Kit: No. AV-2-22
Scale: 1/72
Manufacturer: Aviation Usk, 602 Front St., Box 97, Usk, WA 99180, phone 509-445-1236
Price: $19.95 plus shipping
Comments: Mixed media, 63 parts (39 injection-molded plastic, 21 photoetched brass, 2 resin, 1 vacuum-formed canopy), decals.
Goodyear's F2G "super" Corsair incorporated new design features tailored to increase performance, particularly its rate of climb. Although the F2G retains the Corsair's telltale gull wing, it had a cut-down rear fuselage, bubble canopy, and an elongated cowl holding the massive 28-cylinder Pratt & Whitney R-4360 Wasp Major engine. A large air scoop on top of the forward fuselage, a taller vertical stabilizer housing an auxiliary rudder, and a redesigned cockpit with a floor and console arrangement similar to the F4U-4 also were installed.
A contract for 400 F2Gs was canceled at war's end, and only 10 were built. Several found new life as air racers, displaying gaudy colors and markings.

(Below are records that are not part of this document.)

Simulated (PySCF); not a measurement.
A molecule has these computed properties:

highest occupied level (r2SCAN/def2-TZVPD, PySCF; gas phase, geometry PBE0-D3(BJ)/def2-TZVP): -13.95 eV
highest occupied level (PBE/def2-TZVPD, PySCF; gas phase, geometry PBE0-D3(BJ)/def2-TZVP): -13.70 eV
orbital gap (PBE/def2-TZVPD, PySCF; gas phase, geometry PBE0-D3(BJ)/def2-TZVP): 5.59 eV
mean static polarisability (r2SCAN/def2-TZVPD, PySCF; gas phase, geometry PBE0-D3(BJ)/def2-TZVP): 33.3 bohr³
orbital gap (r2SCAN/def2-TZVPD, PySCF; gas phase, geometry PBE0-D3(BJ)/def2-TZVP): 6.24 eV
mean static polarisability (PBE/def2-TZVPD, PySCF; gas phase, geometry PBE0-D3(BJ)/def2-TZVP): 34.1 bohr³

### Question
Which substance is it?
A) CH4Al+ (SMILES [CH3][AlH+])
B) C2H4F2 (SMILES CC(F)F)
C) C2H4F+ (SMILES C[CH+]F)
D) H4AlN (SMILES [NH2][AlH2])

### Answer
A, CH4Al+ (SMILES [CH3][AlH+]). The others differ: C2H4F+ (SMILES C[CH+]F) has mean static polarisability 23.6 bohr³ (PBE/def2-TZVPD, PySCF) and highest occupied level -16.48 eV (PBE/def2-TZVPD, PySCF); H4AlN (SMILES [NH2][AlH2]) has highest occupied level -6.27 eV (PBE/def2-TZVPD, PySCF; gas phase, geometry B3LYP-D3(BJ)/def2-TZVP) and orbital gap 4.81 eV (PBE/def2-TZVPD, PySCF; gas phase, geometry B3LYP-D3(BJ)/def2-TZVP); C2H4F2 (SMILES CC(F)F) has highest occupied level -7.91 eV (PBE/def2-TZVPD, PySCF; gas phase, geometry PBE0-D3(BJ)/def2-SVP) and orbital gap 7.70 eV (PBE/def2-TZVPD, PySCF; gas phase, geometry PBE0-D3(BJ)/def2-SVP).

Aviation Usk's F2G features fine recessed panel lines and little flash, a sheet of brass photoetched parts for the cockpit, landing gear, and oil cooler detailing, and an excellent vacuum-formed canopy. Two resin air scoops for the air racers are included, but not shown in the assembly drawings. The highlight is the decal sheet featuring opaque white and yellow lettering and black outline stripes for the colorful racers.
The kit captures most of the detail changes to the F2G. The wing leading-edge scoops aren't right though; they should be shorter and more squared off. The big mistake is the engine - the kit provides the front face of an R-2800 with two banks of nine cylinders. The correct R-4360 should have 28 cylinders in four banks of seven.
Surface detail of the kit is good, but my sample had several blemishes, which I smoothed out with sandpaper and a coat of Future floor polish. The photoetched interior looks sharp with the photo-film gauges accenting the relief-etched panel.
Once you clean up the edges of the plastic parts, the fit is good. You can follow the instructions easily, but the inclusion of numbers for the plastic parts seems odd since the parts on the sprues have none.
Be careful assembling the cockpit; if the side consoles are placed too far out, the fuselage will not close tightly. Also, the locator tabs on the inside of each fuselage half are not properly aligned, so dry-fit and adjust the cockpit tub into the fuselage.
As it comes in the kit, the model best represents the land-based F2G-1 with no tail hook. I had trouble fitting the rearmost tail-wheel-well cover. Be careful trimming the vacuum-formed canopy. It is delicate, and without a spare, you have only one chance. No antenna mast or pitot tube is provided, so I scrounged them from spare Corsair kits. A tiny candle symbol in step 3 suggests stretching sprue for the exhaust pipes. In contrast to the well-detailed cockpit, there is no detail in the wheel wells.
Aviation Usk's super Corsair was a lot of fun to build. I spent about 20 hours on it. Since the Corsair is my favorite propeller-driven aircraft, I had to have this kit in my collection. Moderately skilled modelers should have no problem building it. The outline and overall dimensions compare favorably to the information in both Squadron/Signal's F4U Corsair In Action and Detail & Scale F4U Corsair Part 1.